I confess that this was my first and only visit to the Isle of May, taking the ferry from Anstruther with friends, including author Hamish Brown. We did not realise how fortunate we were, because the following day was the last day trip to the island in 2022. The warden David Steel @Steelybird, who I follow on Twitter for his amazing photos, needed to shut the whole island down due to bird flu. Tragically, this has decimated the population of sea birds up and down the east coast of the British Isles, especially on nearby Bass Rock, famous for its gannet population.
I say that this is a confession. When walking the coastal path and writing The Healing Paths of Fife we walked most of the way between the Forth Rail Bridge and St Andrews, but there were a few wee sections which were purely in my imagination, alongside some timely research, and one of these was a trip to the Isle of May.

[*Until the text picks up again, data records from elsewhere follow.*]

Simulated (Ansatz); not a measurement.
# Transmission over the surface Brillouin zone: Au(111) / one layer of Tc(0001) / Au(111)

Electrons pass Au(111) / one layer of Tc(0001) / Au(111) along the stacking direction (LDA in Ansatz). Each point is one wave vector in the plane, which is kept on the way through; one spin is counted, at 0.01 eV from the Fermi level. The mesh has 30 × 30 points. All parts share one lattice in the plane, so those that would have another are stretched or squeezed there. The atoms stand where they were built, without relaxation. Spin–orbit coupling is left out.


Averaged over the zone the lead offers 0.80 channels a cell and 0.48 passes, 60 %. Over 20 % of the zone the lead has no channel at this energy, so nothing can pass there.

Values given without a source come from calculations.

How the island helped me in Mind, Body and Spirit
The boat trip over was a matter of mind over body as the boat rolled in the stormy waters. Hamish, however, was bobbing up and down, eating his sandwiches and pointing out various sightings of puffins, other sea birds and even seals. I was sooo relieved to be on terra firma and so was my husband!
We had brought a stick with us because we had to walk through a colony of nesting terns. The stick was not to thrash about, as it was explained to us; the birds go for the highest point and so an umbrella would do just as well. I was mighty glad not to have my head dive bombed, I can tell you.
Once we had safely navigated both of those assaults to our bodies, we set off at a pace following Hamish to a favourite spot he knew where the puffins hung out, called Bishop Cove. It was magical. They are such heart warming creatures. We sat among them watching them waddle to their burrows, peer out to sea or dive down to the water, skimming the surface in search of a place to fish. It was as if a calm had descended. We sat on the rocky ground eating out picnic, absorbing their world all around us, almost at eye level with them. They made us smile. They made us laugh. We hardly spoke as a silence crept over us. We certainly lived in the moment.
How I was inspired by the island
The Isle of May as a place of pilgrimage has always inspired me; its location at the mouth of the Firth of Forth en-route between Lindisfarne and St Andrews. One day, I believe, my writing will take on the direction of a pilgrimage in days gone by, just as it did in The Healing Paths of Fife; a personal fantasy memoir and pilgrimage describing when we first relocated from Bedfordshire to Fife including ‘meeting and talking with famous folks along the way. The lives of saints, whose unusual names have also intrigued me since moving to Scotland; St Mungo for example sounds like a perfect subject for fact/fiction. His name crops up in so many places we have visited and his birth is a legend in these parts.
Meanwhile, I am still searching for the direction my writing journey should take in the here and now; but I do believe I’m edging closer to feeling at peace in knowing the way I should take next.
On our journey home it was as still as a pond and I fell fast asleep. Unusual for me.